Expansion Highlights Global Ambitions Of Chinese Brands And Massive Challenges
Virtually unknown outside of its native country, where it operates over 10,000 retail outlets, on July 26 the Chinese retailer Bosideng is set to open its first overseas flagship in London, located on the city’s swish South Molton Street. A first for a Chinese clothing label of Bosideng’s size — though Chinese sportswear maker Li Ning opened a short-lived outpost in the US — the brand’s moves illustrate an interesting dynamic in the international world of fast fashion: As major international players like Zara, H&M and Uniqlo dig deeper into the mainland China market, mainland Chinese retail powerhouses have their sights set on expanding abroad.
This doesn’t mean that Bosideng’s journey to the West will be a carbon copy of the domestic strategy that made it “big in China.” As Jing Daily noted in May, the brand hopes to go (or appear to go) more upmarket, with the majority of the products stocked at Bosideng’s new London location to be manufactured in Italy, mainland Europe and China. Designs for the new store have been created in collaboration with Nick Holland and Ash Gangotra, who previously worked with former Oasis frontman Liam Gallagher and his label, Pretty Green.
Though the company currently has not yet detailed further European expansion plans, Bosideng UK chief executive Wayne Zhu said, “A move into Europe has been a goal of Bosideng for some time, and we’re very excited to be launching in such a prominent location in London.” As Zhu told the FT’s Beyondbrics blog this week, the company also hopes to open a New York location, but “the right Manhattan location has yet to come available.” According to Zhu, Bosideng hopes that its overseas locations will contribute around five percent of group revenue.
Considering his brand is unheard-of to nearly all in London but overseas Chinese students or tourists, to call this ambitious is a true understatement.
Much of Bosideng’s potential in the London (or European, or American) market will come down to three core questions: One, how will it position itself, price- and segment-wise? Priced too high, Londoners and visiting Chinese tourists will opt for established domestic or European brands. Priced too low, they’ll opt for known entities like Zara, Marks & Spencer, or the Gap.
Two, will potential customers be turned off by the brand’s somewhat awkward-sounding name?
Three, what kind of online presence will the brand have? Compare the look and functionality of Bosideng’s official website or London site to those of high street retailers like Uniqlo and H&M or high-end brands like Louis Vuitton and Dunhill. Aside from being attractive, user-friendly, and highly integrated with social media, these sites embody the look and feel of each brand. Bosideng has yet to even officially launch in London, yet its online persona isn’t doing the brand any favors with any potential customer who logs on to look into it.

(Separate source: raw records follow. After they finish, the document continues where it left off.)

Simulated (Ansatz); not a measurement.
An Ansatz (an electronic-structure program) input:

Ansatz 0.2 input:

So does Bosideng really have a chance outside of China? Possibly. But not because of domestic British shoppers. At the moment, the brand is more likely to see its customer base be mostly made up of London-based Chinese nationals, overseas students and visiting tourist-shoppers. But, if the brand manages some clever marketing, refocuses its online presence, and follows the Uniqlo school of positioning an unknown Asian brand as a cool alternative to established Western names, it might have a fighting chance to pay its sky-high London rent and eventually stride into continental Europe. Otherwise, it might turn out to be a very expensive lesson in overseas retail for Bosideng (and a valuable case study for other ambitious Chinese brands).